Esther McCarthy reviews Our Kind of traitor and Everybody Wants Some
Our Kind of Traitor (15A) ****
The latest adaptation of a John Le Carre bestseller sees Ewan McGregor and Naomi Harris play Perry and Gail, a middle class English couple looking to overcome a rough patch in their marriage with a sun holiday in exotic Marrakech.
There, the couple befriend a flamboyant and charming Russian man, Dima, and his young family. But even from their initial meeting, there appears to be more to Dima than meets the eye - his taste for expensive wines and a luxurious lifestyle suggest he may be a powerful character.
It emerges that Dima is one of the Russian Mafia’s top money launderers and is, he claims, desperate to disassociate himself and his family from the dangerous characters he works for.

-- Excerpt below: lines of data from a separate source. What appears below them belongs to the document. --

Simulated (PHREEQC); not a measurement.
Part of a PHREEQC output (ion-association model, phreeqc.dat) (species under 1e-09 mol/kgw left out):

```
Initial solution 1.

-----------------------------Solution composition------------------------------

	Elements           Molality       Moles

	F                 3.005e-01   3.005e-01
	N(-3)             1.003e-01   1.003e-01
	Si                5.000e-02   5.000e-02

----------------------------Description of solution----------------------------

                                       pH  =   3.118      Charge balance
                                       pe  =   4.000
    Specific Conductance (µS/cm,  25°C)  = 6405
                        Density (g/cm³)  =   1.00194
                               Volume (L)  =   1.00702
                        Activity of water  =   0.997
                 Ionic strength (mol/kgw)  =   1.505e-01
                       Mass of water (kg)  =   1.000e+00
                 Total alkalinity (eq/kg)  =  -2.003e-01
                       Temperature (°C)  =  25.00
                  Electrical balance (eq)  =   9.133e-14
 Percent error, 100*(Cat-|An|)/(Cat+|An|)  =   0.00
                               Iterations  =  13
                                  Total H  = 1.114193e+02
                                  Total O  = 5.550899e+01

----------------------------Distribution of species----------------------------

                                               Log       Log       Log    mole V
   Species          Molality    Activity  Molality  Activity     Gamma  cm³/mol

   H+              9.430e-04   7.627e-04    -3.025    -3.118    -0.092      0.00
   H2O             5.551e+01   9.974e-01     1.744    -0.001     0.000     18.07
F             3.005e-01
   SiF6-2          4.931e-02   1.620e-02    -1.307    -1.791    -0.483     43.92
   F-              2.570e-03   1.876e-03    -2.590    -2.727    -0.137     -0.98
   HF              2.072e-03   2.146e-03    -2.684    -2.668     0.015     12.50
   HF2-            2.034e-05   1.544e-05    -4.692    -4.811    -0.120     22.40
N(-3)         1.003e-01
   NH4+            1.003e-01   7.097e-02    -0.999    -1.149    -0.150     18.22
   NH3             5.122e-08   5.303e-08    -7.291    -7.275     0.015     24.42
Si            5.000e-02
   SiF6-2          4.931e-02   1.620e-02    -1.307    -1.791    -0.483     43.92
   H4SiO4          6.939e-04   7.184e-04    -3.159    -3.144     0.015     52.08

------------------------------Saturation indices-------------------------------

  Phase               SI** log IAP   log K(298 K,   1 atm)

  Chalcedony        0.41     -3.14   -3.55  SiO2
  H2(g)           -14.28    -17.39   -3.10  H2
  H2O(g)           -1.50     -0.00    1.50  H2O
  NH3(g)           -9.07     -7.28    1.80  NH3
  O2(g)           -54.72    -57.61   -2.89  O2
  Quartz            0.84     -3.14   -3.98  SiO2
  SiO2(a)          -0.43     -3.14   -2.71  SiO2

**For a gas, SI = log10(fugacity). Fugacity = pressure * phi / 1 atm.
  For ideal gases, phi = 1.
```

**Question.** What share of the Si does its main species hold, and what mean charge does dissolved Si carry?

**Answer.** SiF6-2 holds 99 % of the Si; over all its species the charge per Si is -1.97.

The British couple are presented with a dangerous challenge - to deliver highly classified information to British secret services in exchange for the safe repatriation of the Russian and his family.
It’s just the beginning of a tale of double-crossing and corrupt politics as the couple and the Russian family attempt a risky journey to safety across Paris, Switzerland and numerous hidden safehouses.
Meanwhile, the couple find themselves drawn deeper and deeper into the negotiations by a ruthless MI6 agent, who may have agendas of his own. Damien Lewis is great here as the agent whose motivations will keep you guessing right through the film.
Everybody Wants Some! (15A) ****
Linklater’s first film following the wonderful Boyhood features a cast of mostly unknowns in universally fine performances.
It centres on Jake (Blake Jenner) a freshman pitcher who’s landed a collage place based on his sports prowess, and tries to fit in in the house he shares with his very different teammates.
There’s the redneck Billy, the suave McReynolds, who’s wonderfully quick with the putdowns, the mysterious stoner Willoughby and the comical Dale.
They may be playing the college students’ game of living as loud and fast as they possibly can, but Jake’s already got his eye on a girl.
The film’s been described as a companion to Linklater’s 90s hit, Dazed & Confused, about high school students getting ready for summer. To be frank, it’s better than that.
The filmmaker and his cast are playing it for laughs (and there is much hilarity to be had) but there is unexpected depth to these jocks too.
Those who tire easily of Linklater’s talky dialogue may find themselves checking out early, but I loved every meandering minute. It’s a sweet and funny and witty film.